Contrary to what some directors might believe, not only do people still watch the films of the Golden Age of Hollywood Marilyn Monroe, but many of them are good. Before she passed away, the actress starred in 29 films between 1946 and 1961 and was in the middle of making her 30th. What she has left behind is still a great highlight of some of the best romantic comedies and a few solid dramas. Here are some of the heavy hitters for those looking to familiarize themselves with Monroe’s oeuvre.
1. Bus Stop (1956)
We are starting with one of Monroe’s dramas. In Bus Stop, directed by Joshua Logan, we see our blonde delight as Chérie, a singer from the Ozarks who has bright-eyed dreams of making it in Hollywood. Her love interest in this movie sucks, but it is a solid film, and it is essential in Monroe’s filmography because it is a role she chose in order to push back against her “vapid” image purposefully. Monroe did that a lot. Logan initially did not want to work with Marilyn and was anxious about her “difficult” reputation, but walked away impressed with her physical comedy skills. In true Hollywood fashion, because Monroe was less “glamorous,” critics could focus more on her acting in this flick.
2. Some Like It Hot (1959)
Directed, produced, and co-written by Billy Wilder, Some Like It Hot is often seen on “greatest of all time” lists. Which is why I put it second here. In all seriousness, this is a great movie. It is about two men who witness a mafia hit and go into hiding dressed as women. This film was made without the approval of the puritanical Hayes Code and, therefore, could play with elements of drag and queerness that make the film iconic and quotable today.
Monroe plays Sugar “Kane” Kowalczyk, a singer with skills on the uke. Both leads grow attracted to Sugar while in drag, leading to bisexual chaos. The success of this film and the greatness of Monroe in it is slightly dampened by the fact that she was heavily addicted to pills at the time, and it became a significant issue on set. Her husband, Arthur Miller, was also an absolute dick on set. Still, as Sugar, she brings kindness (and queerness) to the gold digger and blonde ditz stereotypes she got stuck with. Her wardrobe in this movie, including that low neckline dress, are some iconic outfits in film history.
3. Gentlemen Prefer Blondes (1953)
The film that launched a thousand homages, from Madonna music videos to Birds of Prey. Despite being second-billed to the more famous Jane Russell, there is no denying Monroe is the breakout star of this movie. Directed by Howard Hawks, the film is about Lorelei Lee (Marilyn Monroe) and Dorothy Shaw (Jane Russell) as two best friends who are also showgirls. Lee is engaged to marry a wealthy man, but his father hates Lee for being a gold digger.

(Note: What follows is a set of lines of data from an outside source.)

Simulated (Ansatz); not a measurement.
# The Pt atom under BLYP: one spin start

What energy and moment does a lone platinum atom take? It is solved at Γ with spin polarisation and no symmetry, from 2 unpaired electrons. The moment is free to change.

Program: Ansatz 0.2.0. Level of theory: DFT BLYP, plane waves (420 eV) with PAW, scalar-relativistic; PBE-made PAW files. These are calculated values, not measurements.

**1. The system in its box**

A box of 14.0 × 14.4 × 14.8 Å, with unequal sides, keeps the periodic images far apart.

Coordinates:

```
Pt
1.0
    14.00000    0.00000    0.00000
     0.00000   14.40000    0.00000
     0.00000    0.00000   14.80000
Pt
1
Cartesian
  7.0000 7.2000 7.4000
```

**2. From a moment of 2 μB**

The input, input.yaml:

If you’ve seen this quote: “Don’t you know that a man being rich is like a girl being pretty? You wouldn’t marry a girl just because she’s pretty, but my goodness, doesn’t it help?” It’s from this movie. In this movie, we get Marilyn’s rendition of “Diamonds Are a Girl’s Best Friend.” This is a fun buddy comedy with fun dynamics between the two leads, and it is super quotable. Don’t forget women are made of equal parts of scotch, vodka, brandy, and gin.
4. The Misfits (1961)
The last completed film by both Clark Gable and Marilyn Monroe, The Misfits was written by Arthur Miller, directed by John Huston. Miller was married to Monroe at the time and wrote this film for her. Their marriage was falling apart at the time due to drugs, addiction, and the general sadness of everything, which makes it even weirder that the film is about a woman, Roslyn Tabor (Monroe), who goes to Reno in order to get a quickie divorce and ends up meeting a lot of personalities there. While it was a box-office flop, the performances were superb. I recommend, for more information of the backstory of the film, checking out this video from BKR. It is truly an undervalued classic.
5. How To Marry A Millionaire (1953)
How To Marry A Millionaire is a classic screwball comedy directed by Jean Negulesco starring Betty Grable, Marilyn Monroe, and Lauren Bacall as three hot models in Manhattan who are trying to marry some hot rich guys. Monroe plays the ditz again in this film, but she is so good as Pola. The scene on the airplane where she is reading a book upside down is perfect. She’s charming, cute, and funny all at the same time. Also, she makes those cat eyed glasses work. I just think this is a light, fun movie that not only highlights Monroe, but gives you an awesome look at some of the other strudels of the 1950s.